Wednesday, February 6, 2008

He Is Ryder, Hear Him Roar

Okay...maybe Ryder won't roar. It's not his style. He's one of the most laid-back, pleasant, genuinely nice people I've ever met. But he should be roaring, at least to his coach and GM.

The Canadiens are treating him like crap and have basically run him out of Montreal. The man scored 85 goals in his first three NHL seasons. Last year, he was a minus 25, and the coach and GM told him, "improve your defensive play." So he did. It also changed the way he plays. He started thinking of getting into position to prevent odd man rushes into his own zone, instead of thinking of getting in position to one-time passes in the offensive zone. The goals were hard to come by. After a while, he started hesitating with the puck on his stick, which, for a guy who built a career out of a super-quick release and hard, accurate wrister, was the worst thing he could have done. The line-shuffling helped a bit, but he never stayed on the same line long enough to prove much. Then he became the healthy scratch of the week.

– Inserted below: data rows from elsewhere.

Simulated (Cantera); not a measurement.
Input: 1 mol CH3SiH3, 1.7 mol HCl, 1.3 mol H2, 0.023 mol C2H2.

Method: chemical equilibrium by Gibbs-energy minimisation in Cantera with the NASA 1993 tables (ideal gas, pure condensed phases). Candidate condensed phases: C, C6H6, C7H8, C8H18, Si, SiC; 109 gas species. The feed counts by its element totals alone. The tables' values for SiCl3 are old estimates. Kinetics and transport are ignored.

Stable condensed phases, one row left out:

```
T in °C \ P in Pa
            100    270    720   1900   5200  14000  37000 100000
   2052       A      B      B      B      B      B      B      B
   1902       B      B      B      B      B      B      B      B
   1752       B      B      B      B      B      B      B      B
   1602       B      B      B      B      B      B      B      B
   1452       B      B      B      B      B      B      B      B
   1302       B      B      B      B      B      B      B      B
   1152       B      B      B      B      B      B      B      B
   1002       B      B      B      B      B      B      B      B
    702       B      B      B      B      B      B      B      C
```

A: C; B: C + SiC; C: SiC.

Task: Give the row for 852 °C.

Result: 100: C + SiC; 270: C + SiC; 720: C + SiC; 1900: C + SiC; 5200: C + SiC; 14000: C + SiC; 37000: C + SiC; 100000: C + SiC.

So, here we have a player who's proven he can score goals, sitting in the pressbox, while a converted defenseman with fewer points and a worse plus/minus in more games played takes his spot. No one's pointing at Saku Koivu or Chris Higgins who are also doing nothing, and coincidentally, are the ones who should be setting up a sniper like Ryder. Number seventy-three is taking all the heat for the former first line's demise.

Now we will undoubtedly see him traded before the deadline. He will end up out west, and Bob Gainey will get some grinder, or underachiever or draft pick for him. Maybe the trade will work out for Montreal, maybe it will be another Ribeiro-for-Niinimaa. But it didn't have to be this way. If Ryder had been let play with someone other than his struggling former first linemates for a decent stretch, he might have put up some respectable numbers and helped the team complement the Plekanec line's scoring. Once you know how to put the puck in the net, you don't forget it. He will go to another team and he'll find it again.

I'm sorry Ryder's stay in Montreal will end on such an ignominous note. He might not be roaring...but all of us who cheered him in the past will be doing so on his behalf.

3 comments:

NailaJ said...

I agree.
Not only does Ryder deserve better treatment, a guy can't improve if he's not playing. You can't get your groove back if you don't try.

It's too bad that the Habs don't trust him, but unfortunately, I agree... It's probably the end of Ryder in Montreal

Brian said...

They destroyed this guy. He was on the way to becoming a bona fide sniper and they asked him to be more responsible on D. If they had tried that with Lafleur, he would have just looked at them and said, "You take care of your end of the ice, and I'll take care of mine." Great post. I still think that trading him will turn him into the Habs' Jacob Marley!

HabsInBlood said...

I agree about the way Ryder was treated this year. Perhaps his laid back attitude hurt him with Carbonneau and maybe added a few to the number of times he sat. If he had bitched about it, maybe Carbo would have seen it as a more positive sign in his eyes. I'm not saying Carbo was right ... just a personality thing. Remember (wait, maybe this hadn't happened yet the day this thread was first started :-)) how Dandy crabbed when he sat. He seemed to be back in the lineup in no time. I'm sorry but we need Ryder playing more than Dandenault, especially at a forward position.

If Ryder is gone for sure at the end of this year when you look at $$ numbers, I could digest a move that involved him by the trade deadline. But, if we can keep him here past this year, I still think he has a lot of upside in his career and I would hate to see him do it somewhere else.